Ian McEwan’s The Child in Time is an aggressively challenging book to adapt. Not only does it deal with some heavy subject matter, but time and space are manipulated throughout the novel with the reader reliant on protagonist Stephen’s point of view to follow the many angles of the narrative. This one-off BBC drama – directed by Julian Farino and adapted by Stephen Butchard – then, had a significant job to do.
When author Stephen Lewis (Benedict Cumberbatch) loses his daughter on a normal day at the supermarket, his life is completely transformed. Battered by uncertainty and grief, Stephen’s wife Julie (Kelly Macdonald) moves to a remote cottage to escape reminders of their old life, and Stephen must deal with the sudden breakdown of his best friend all while he continues to hope for Kate’s return.
In terms of screen adaptations of McEwan’s work, the majority of the audience will be most familiar with Atonement starring Keira Knightley and James McAvoy, which was far more naturally cinematic and – to a point – straightforward than The Child in Time. Rather than a single rug pull, this story deals with its more complex subject matter in pretty much every scene and exchange.
The beginning of the film hinges on how well it portrays the inciting incident, and it’s as sudden and terrifying as it’s always been. One minute Kate is playing while her father pays for their shopping and the next it’s as if she was never there at all. She continues in the story merely as a spectre hanging over them, her presence felt but never again truly seen or heard.
Cumberbatch has never been better than he is here, managing to believably inhabit Steven as the ‘everyman’ when he’s made a career out of portraying aloof eccentrics. It’s immediately clear why the actor/producer wanted to tackle the material, as it exposes his talents to the mainstream in a way that hasn’t really happened since his rise to fame. It’s also a great story.
Kelly Macdonald perfectly captures the other side of the couple’s struggle, as she tries in vain to create a new chapter of her life. The way they both slip back into their old routines when they see each other after almost a year is perfectly judged, and feels almost intrusive to watch at times. It’s a marriage cracked but not totally broken, which is a quieter side to a marriage breakdown we don’t get to see a lot.
The book’s lengthy political meetings about the future of childcare are smartly cut down to a bare minimum, and we’re left only with the scenes that potentially impact our feelings about Steven, Charles (Stephen Campbell Moore) or the larger themes going on. Chief among those is the loss of childhood, with one speaker arguing that parenting has become something to be outsourced, and family life eroded.
This pronouncement obviously impacts Steven as he, just three years after Kate disappeared, continues to leave his grief and psychological wounds open to the elements. If he were to begin properly healing then Kate would be gone forever, he feels. She must be kept as alive as possible in their lives.
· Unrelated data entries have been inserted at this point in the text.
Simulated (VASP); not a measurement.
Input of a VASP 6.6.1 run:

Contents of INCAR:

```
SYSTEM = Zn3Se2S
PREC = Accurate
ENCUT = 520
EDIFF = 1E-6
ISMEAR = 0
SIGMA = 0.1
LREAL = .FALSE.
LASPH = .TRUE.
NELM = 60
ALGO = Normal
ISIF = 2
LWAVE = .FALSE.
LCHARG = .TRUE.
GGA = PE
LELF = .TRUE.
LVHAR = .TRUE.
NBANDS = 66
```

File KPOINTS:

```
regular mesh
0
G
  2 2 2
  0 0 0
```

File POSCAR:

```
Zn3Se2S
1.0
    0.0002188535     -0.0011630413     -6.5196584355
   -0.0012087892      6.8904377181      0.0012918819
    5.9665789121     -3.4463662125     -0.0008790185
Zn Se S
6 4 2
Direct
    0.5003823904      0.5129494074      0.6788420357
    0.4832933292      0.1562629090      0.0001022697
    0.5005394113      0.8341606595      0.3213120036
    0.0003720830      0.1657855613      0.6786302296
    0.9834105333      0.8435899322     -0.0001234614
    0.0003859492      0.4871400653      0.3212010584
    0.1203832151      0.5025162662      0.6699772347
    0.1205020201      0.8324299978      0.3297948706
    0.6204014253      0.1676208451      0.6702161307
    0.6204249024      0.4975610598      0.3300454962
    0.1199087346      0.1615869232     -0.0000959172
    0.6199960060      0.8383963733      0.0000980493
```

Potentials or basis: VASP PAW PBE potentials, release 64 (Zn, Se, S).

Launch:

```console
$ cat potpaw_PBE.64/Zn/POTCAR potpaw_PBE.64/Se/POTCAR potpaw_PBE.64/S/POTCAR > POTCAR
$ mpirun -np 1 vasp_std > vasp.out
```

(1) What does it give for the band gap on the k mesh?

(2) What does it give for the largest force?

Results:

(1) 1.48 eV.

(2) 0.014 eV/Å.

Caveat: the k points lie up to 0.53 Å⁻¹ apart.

A Child in Time is a brutal watch for parents and probably impossible for anyone who’s actually lost a child. Steven is shown as a barely functioning man following the loss of his daughter, and the sequence in which he mistakes another child for Kate at the school gates is absolutely savage.
Meanwhile, as Charles and his wife also move away, something peculiar begins to happen to Stephen’s friend. At first it seems like he is simply embracing the country lifestyle after so many years in the city, but it soon becomes something more sinister. I’m reluctant to say more here in case there are people reading who have not yet watched. Let’s just say that things get dark, and it’s this thread that provides the emotional climax of the story.
Childlike optimism is ours to lose, the film says, and we must be careful not to abandon it. Like the shrine in Stephen’s home, Kate is frozen in time, and so are her parents for much of the running time. Overall, what The Child is Time seems most concerned with is the innocence and experience of the before and after – whether that’s from a traumatic event, or simply growing older.
Only when we confront what is holding us back can be reconcile those two sides of ourselves. As Stephen eventually realises, loving Kate is different than missing her.